Tuesday, January 28, 2014

Able to leap tall buildings

It has been an amazingly boring day that ought not to be repeated soon and that I will forget about as quickly as possible. The only good thing about it was that it went by relatively fast, despite the fact that not one fun thing happened. The highlight of the day was that the domestic help was here, so I suppose it wasn't all bad because she is a kind person and she did clean up the place very nicely. So that was the silver lining. 

I also had a nice lunch, so I guess that once you start looking for the better things in the day, they do show up. And the weather has been good. There was a blue sky and sunshine, although it was a bit chilly, but very nice to take Tyke for walks in. This is what is called, counting your blessings. 

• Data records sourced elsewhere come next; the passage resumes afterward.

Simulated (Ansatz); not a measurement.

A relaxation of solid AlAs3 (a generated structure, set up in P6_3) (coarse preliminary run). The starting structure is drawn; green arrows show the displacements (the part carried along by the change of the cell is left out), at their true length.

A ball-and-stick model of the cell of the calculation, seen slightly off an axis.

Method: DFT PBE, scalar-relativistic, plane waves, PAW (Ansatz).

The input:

My computer table is very clean because I realized that the domestic help could not dust there if there were all sorts of stacks of paper lying around on it, so that motivated me to sort them out. It is very pleasant to work by a clean surface and not be faced with chaos. It was done in a snap too. I am actually very decisive once I make up my mind and can create order in no time at all. I rarely regret tossing out anything. 

I want to buy a large, rather shallow, colorful pot that holds several plants for the new coffee table and I wonder where I am going to find something like that without it costing me an arm and a leg. I have been pondering upon this all day and trying to think of the possibilities. There is the flower shop around the corner that is not too expensive, but I don't know if I will find anything like it there. I will have to walk over and see what is available. There may be more choices than I think. 

I know, this is a typical first world problem and I am glad that it is one of the few pressing ones that I have. But I do have to add that I don't fixate on the really big impossible to solve ones. I do know when I'm beat and what I can't fix and just have to learn to live with. My life is by no means a bed of roses, but I am not a pessimist and I do not dwell on the negative areas of my life. I think most healthy people do not or we would all go crazy. 

That still doesn't take anything away from the fact that this has been a boring day. I think I will end it with watching a bit of television while eating my dinner. Sometimes you just have to please your eyes and your taste buds.